Even the tiny handful of people who were born a hundred years before, or even one or two years earlier, cannot remember 1912 because they would have been too little. So why do I glance back? The news these days are relentlessly centered on financial malfeasance, the economic slump, and tiny electronic appliances we hold in our hands. And, of course, the elections—but that’s a perennial. That all-purpose warding phrase occurred: This too shall pass. Then I thought I’d look. Sure enough, looking by decades, the menu changes but—say in 2002, 1992—not yet the taste and flavor. So I went back a hundred years.
1912. Taste and flavor are quite different. It was the year that the Titanic sank. If you are now a citizen of Arizona or New Mexico, those two regions became states of the Union that year. The year before there were no Girl Scouts of America. In a hard-fought contest, T. Wilding defeated A. Gore. Gore? Already campaigning back then? No. This was Wimbledon, and A. Gore was Arthur Gore. Elihu Root—whose name signaled recognition in my mind but little else—won the Nobel Peace Prize for promoting international cooperation between nations through arbitration. Root failed. If a time machine could transport me to August 17, 1912, and in conversation I would refer to the two World Wars, people would give me puzzled looks. The roots of war, however, were also present—and not just the roots of the great wars but multiple small ones that still plague us: the Balkan Wars began in October. This signaled the eventual breakup of the Ottoman Empire. Serbia and Bulgaria, with secret Russian backing—and joined by Greece and Montenegro—set about to reclaim Ottoman conquests of European territory. A hundred years later, that process is still in motion.
Today brings news of banks hoping to get a special Internet domain-name category. In 1912 the Radio Act parceled out three- and four-letter station codes and restricted access to one radio frequency. The unemployment rate was 4.6 percent in the United States. My time-travelling self is also babbling on about the coming Great Depression—and getting the Cassandra treatment. No one believes my prophecies. Woodrow Wilson was still running for President, running against Roosevelt—Teddy, that is—running as a Bull Moose yet. Same old politics—but a somewhat different flavor.

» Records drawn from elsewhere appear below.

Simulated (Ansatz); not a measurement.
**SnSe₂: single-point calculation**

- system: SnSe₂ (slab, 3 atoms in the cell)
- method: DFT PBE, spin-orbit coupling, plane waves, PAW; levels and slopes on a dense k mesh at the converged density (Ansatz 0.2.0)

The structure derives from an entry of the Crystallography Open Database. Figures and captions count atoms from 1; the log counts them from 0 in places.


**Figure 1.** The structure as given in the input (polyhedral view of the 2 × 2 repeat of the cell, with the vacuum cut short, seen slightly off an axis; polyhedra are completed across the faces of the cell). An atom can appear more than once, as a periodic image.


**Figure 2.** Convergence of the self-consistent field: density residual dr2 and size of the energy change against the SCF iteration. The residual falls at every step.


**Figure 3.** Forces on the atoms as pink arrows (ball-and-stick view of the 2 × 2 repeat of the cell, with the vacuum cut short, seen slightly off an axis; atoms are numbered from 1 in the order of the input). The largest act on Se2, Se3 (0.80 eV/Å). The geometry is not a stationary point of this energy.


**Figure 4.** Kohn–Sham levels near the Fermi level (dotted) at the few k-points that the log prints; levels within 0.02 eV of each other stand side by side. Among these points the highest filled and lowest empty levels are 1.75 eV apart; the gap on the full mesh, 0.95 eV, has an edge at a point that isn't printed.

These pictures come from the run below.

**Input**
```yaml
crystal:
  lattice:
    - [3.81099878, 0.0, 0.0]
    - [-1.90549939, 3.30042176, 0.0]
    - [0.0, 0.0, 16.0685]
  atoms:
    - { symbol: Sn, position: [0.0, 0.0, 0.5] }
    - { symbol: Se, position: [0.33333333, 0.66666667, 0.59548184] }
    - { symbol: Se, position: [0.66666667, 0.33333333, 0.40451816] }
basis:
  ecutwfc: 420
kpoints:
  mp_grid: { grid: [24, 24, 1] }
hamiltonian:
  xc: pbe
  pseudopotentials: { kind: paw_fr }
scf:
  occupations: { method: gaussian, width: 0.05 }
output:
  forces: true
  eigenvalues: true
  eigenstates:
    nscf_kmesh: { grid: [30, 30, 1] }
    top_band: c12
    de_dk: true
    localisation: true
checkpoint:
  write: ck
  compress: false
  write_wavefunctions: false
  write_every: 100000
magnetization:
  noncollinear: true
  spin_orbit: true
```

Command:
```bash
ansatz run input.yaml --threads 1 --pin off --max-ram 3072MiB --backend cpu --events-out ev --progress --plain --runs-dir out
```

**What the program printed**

My time-time travelling persona, looking forward in time from 1912, gains a quite different view of that well-worn phrase, This too shall pass. Yes, it will, this world of 1912. But what shall come in its wake? What came for that time were two of history’s greatest wars, its greatest collective economic meltdown, the Ice Age of the Cold War—which, oddly, created a period of sanity in this country—and after that, and the Berlin Wall, the perfecting hand of Progress has brought us Today. And this too shall…
This post is a lovely reminder to us all that we should meet the over-hyped excitement of today with the sobering insight of perspective. Cheers!